AAPT has not yet had any discussions with the Federal Government about a possible role in the $43 billion National Broadband Network, its CEO Paul Broad said this week.
Paul Broad (Credit: AAPT)
"We haven't had discussions with them yet," Broad told ZDNet.com.au, "we're hoping to have discussions with them soon."
AAPT is Australia's third largest carrier and owns a substantial amount of fibre around the nation. The number one and two carriers, Telstra and Optus, have already been talking to the government about their involvement.
Telstra was given a second lease of life with the broadband announcement as the government expressly said that it was allowed to become involved in the project. It acted quickly, with chairman Donald McGauchie and CFO John Stanhope flying to Canberra to meet with the government.
The telco has created a special committee including the pair to negotiate with the Federal Government. The group hasn't included outgoing Telstra CEO Sol Trujillo, on the grounds that negotiations would likely continue after he has gone.
Optus was lavish in its praise of the government's plan when it was announced.
AAPT, on the other hand didn't have only positive things to say about the new idea. Paul Broad said on Lateline Business that he didn't believe the network could make a return by offering prices similar to those currently available. He believed prices would need to be around $200 a month for end users. He called for the government not to duplicate existing infrastructure in metro areas, instead focusing on the regional blackspots.

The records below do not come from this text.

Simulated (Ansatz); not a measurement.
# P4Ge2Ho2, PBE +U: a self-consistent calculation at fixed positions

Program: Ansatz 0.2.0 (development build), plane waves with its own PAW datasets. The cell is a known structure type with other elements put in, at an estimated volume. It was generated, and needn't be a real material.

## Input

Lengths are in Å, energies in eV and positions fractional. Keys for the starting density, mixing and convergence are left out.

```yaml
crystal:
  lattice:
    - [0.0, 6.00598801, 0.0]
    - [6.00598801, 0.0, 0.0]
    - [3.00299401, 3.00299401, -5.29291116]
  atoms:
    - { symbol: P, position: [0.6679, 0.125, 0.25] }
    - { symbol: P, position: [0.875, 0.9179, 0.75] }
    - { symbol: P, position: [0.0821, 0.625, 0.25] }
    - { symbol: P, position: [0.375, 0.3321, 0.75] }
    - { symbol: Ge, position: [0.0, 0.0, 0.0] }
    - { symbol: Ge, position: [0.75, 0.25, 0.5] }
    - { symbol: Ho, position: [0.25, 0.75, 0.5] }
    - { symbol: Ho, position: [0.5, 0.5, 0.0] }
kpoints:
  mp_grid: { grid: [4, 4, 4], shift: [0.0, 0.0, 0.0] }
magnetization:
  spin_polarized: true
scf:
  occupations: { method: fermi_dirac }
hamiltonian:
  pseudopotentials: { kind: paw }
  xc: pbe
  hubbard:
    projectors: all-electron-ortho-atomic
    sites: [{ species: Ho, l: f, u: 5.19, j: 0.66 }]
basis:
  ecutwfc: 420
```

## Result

AAPT wouldn't want a stake, he said, although it would happily participate and also put customers on it. "I would say that we wouldn't be investing any more dollars in it just as we withdrew from the NBN proposal in the first place," he said.
According to Broad, the plan leaned on the side of extravagance. "I'm in the view that I've never found the economics to work to fibre-to-the-home. Just the economics never stack up. And I spent too much of my life trying to get governments to stop making irrational decisions about taxpayers' money," he told Lateline Business.
Telstra would not comment on what its discussions with the government had entailed. Optus' Krishnapillai said that the government had spoken to the carrier on the NBN as well as other issues. He said the company was working out its next steps and that some idea of how to proceed could be hammered out in the next few weeks.












Who cares if Optus thinks the NBN is the best thing since sliced bread, and who cares if AAPT won't touch it with a barge pole because FTTH in Broad's view is "irrational".
It's not the point; the Government isn't here to curtail to the needs of big business when the private sector wants something directly out of line with what is best for Australia.
A Fiber to the Home National Broadband Network is by far the best thing for Australia, now and for the future.
Optus and AAPT obviously have vastly differing opinions because of only one thing, they only exist because they are motivated by profits for their shareholders, and that's obviously, simply and unarguably the case.
So what if the NBN doesn't make money for AAPT? It doesn't have to! It doesn't have to make money for anyone at all in the traditional short sighted dollar sign way of seeing things. The NBN is a national civil infrastructure which will put us years ahead as a nation and keep us there in the future with almost no further upgrades to the network needed- unlike anything the private sector has come up with.
Big business; realise you must come inline with what is best for the nation; and as the tide of national need changes, you must change with it or be left behind with an unfit business model, trying to twist the Goverment's arm to spare you from a natural extinction - and even worse trying to drag the Nation with you by forcing us to use your uneconomical services out of love, something which if you had for the nation you wouldn't be in this mess.